You might be thinking: Who the heck plans to move six months out?!
There are a few key reasons that I see people plan a move for this long: First, many families who need to relocate for jobs or any other reason often wait for a school year to end before making the full move. Parents want their kids to be able to finish out their current year, but know that the move is imminent. Second, I see more and more people moving to dream locations just because they can! Working from home has allowed so many the opportunity to move to more affordable places, more desirable locations or into their dream homes. In these instances, they are planning out every part according to their own needs. So if a move six or seven months out is easier to plan and execute, then that’s exactly what they’re doing.
My husband and I fall into the second category. We are ready to move to our dream location, but we don’t want to rush it. We’re taking our time to research the area, find the right house and give ourselves enough time to properly plan for the move.
According to our ideal timeline, we’re currently about six months away from moving day. So there are two key tasks that I have on my schedule this month:
The Kitchen: With just 26 weeks here at our current house, I’m starting to look at the foods we have in our freezer and in our pantry. We like to pre-cook large meals and freeze leftovers for easy week-night cooking all the time, but now it’s time to figure out how to empty out the fridge before the move. The pantry is the same way. 3 bags of 00 pizza dough flour sitting in our pantry right now means that we should probably make pizza a few times before we move. Ideally, I’ll figure out how to plan meals so that our freezer and our pantry are as empty as possible on moving day.
Paperwork: I am notorious for keeping paperwork that has any semblance of importance in our filing cabinet. I am also notorious for letting that paperwork accumulate year over year with no process in place to purge it on a regular basis. So now, I’m looking at several years of paperwork to go through and decide what is important to keep and what to recycle.

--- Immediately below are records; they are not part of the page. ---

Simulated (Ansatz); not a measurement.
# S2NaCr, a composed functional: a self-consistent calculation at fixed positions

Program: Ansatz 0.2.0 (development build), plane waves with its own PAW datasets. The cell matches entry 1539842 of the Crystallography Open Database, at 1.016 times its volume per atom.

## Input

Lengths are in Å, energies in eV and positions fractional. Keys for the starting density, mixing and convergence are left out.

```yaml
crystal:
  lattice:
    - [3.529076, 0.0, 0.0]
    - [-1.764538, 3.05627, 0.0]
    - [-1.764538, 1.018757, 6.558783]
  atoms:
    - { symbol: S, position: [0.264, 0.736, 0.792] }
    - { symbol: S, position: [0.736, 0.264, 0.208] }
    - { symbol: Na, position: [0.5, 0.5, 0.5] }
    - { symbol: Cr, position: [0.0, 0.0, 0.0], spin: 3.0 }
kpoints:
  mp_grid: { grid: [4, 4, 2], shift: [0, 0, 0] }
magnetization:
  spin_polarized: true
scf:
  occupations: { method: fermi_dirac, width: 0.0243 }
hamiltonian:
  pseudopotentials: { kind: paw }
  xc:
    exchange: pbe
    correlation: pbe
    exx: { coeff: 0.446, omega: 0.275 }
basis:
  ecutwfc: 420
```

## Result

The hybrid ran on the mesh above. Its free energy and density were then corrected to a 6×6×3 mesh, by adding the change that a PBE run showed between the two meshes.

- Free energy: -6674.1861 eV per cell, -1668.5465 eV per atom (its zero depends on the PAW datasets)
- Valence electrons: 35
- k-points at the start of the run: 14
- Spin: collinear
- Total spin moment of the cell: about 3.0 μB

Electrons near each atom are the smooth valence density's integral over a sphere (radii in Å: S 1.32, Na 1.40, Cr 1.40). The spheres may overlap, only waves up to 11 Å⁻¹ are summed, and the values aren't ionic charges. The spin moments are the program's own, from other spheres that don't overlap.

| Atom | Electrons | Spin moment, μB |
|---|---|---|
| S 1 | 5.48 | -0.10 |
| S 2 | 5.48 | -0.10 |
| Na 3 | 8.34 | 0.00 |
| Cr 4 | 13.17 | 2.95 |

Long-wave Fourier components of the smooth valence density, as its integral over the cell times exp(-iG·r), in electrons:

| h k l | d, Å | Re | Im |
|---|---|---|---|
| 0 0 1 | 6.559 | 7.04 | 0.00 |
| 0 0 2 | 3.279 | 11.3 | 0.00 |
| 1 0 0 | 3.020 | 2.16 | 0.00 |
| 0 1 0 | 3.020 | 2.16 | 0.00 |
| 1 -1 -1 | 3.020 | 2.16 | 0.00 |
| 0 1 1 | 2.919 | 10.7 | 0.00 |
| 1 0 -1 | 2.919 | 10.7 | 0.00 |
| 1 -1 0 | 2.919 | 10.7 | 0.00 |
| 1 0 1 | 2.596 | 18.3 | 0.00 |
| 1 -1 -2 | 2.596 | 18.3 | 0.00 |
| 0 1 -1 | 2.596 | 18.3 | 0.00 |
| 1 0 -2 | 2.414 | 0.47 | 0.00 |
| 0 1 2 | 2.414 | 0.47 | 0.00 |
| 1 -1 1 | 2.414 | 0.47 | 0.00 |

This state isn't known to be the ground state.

These tasks can of course be tackled later in the planning process, but I like to give myself as much time as possible. It makes me feel that the tasks aren’t quite so daunting. If we have 5 drawers in the filing cabinet and I dedicate enough time to get through one drawer per month, that feels much more manageable than going through the entire cabinet in a weekend.
As we move on to future months, more projects like this will be added to the list. Getting started with these two areas this early also helps to remind me that it can all be done! After a couple weeks of going through a few folders of paperwork at a time and eating one of our frozen meals each week, I’m reminded that slow and steady will win this race.